According to a study by Brown University’s Watson Institute for International
and Public Affairs, America’s post-9/11 wars have displaced 37 million people.
And even before Donald Trump entered the White House, the United States had
refused to ratify international treaties that ban land mines, cluster bombs and
nuclear tests, regulate the global sale of arms, protect the oceans, enable
prosecution of genocide and war crimes, and safeguard the rights of women,
children and people with disabilities. Most countries on earth have ratified
all or nearly all of these agreements. No other nation has spurned every single
one.
Mr. Trump has added to this
litany of noncompliance by withdrawing the United States from the Paris climate
agreement, the Iran nuclear deal, the World Health Organization, the
Trans-Pacific Partnership negotiations, the United Nations Human Rights
Council, the United Nations Educational, Scientific and Cultural Organization,
the Treaty on Open Skies and the Intermediate-Range Nuclear Forces Treaty. This
isn’t the record of a country that has earned the right to global leadership.
It’s the record of a country that should work on global membership first.
Unfortunately, even Mr.
Biden’s advisers — who are multilateralists by American standards — have
trouble imagining cooperation without dominance. “Whether we like it or not,
the world simply does not organize itself,” Mr. Blinken has said. But the
United States has discovered what happens “when some other country tries to
take our place or, maybe even worse, no one does, and you end up with a vacuum
that is filled by bad events.”
But it’s not true that
international cooperation collapses without America calling the shots. After
the United States announced that it was leaving the Paris climate agreement,
not a single other signatory followed it out the door. To the contrary, the
European Union, China, Japan and South Korea have recently pledged to make their
economies carbon-neutral by at least 2060. This summer, after the Trump
administration threatened to leave the World Health Organization, France and
Germany promised to increase their contributions.
The point isn’t that
American participation in common global efforts is unnecessary. To the contrary
— it’s vital. But most of the time, America best serves these efforts less by
dictating the rules than by agreeing to them.
Choosing partnership over
leadership may strike some as un-American. But it’s what most Americans want.

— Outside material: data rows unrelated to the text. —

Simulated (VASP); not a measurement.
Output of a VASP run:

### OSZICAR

For 20 years, Gallup has been asking Americans whether the United States should
play “the leading role,” a “major role,” a “minor role” or “no role at all” in
world affairs. By large margins, “major role” always comes in first. This September,
when the Chicago Council on Global Affairs asked Americans whether they
preferred the United States to play a “dominant” or a “shared” leadership role,
“shared” prevailed by almost three to one.
It’s not ordinary Americans
who believe the United States must “sit at the head of the table,” as Mr. Biden
said last week. It is foreign-policy elites, who often slander public
opposition to American primacy as isolationism. But there is a dissident
foreign-policy tradition, often championed by those at the forefront of
America’s domestic struggles for justice. In his 1967 speech opposing the
Vietnam War, the Rev. Dr. Martin Luther King Jr. called the United States
government “the greatest purveyor of violence in the world today.” Such a
government, he insisted, should not pretend “it has everything to teach others
and nothing to learn from them.” Rather than seeking to dominate the world, Dr.
King argued, the United States should show “solidarity” with it: first, by
curbing its own contributions to global misery and second, by joining with
others to battle “poverty, insecurity and injustice.”
The Biden team should make solidarity — not leadership — its watchword for approaching the world. In so doing, it would acknowledge that while the United States can do much to help other nations, its first obligation — especially after the horrors of the Trump era — is to stop doing harm.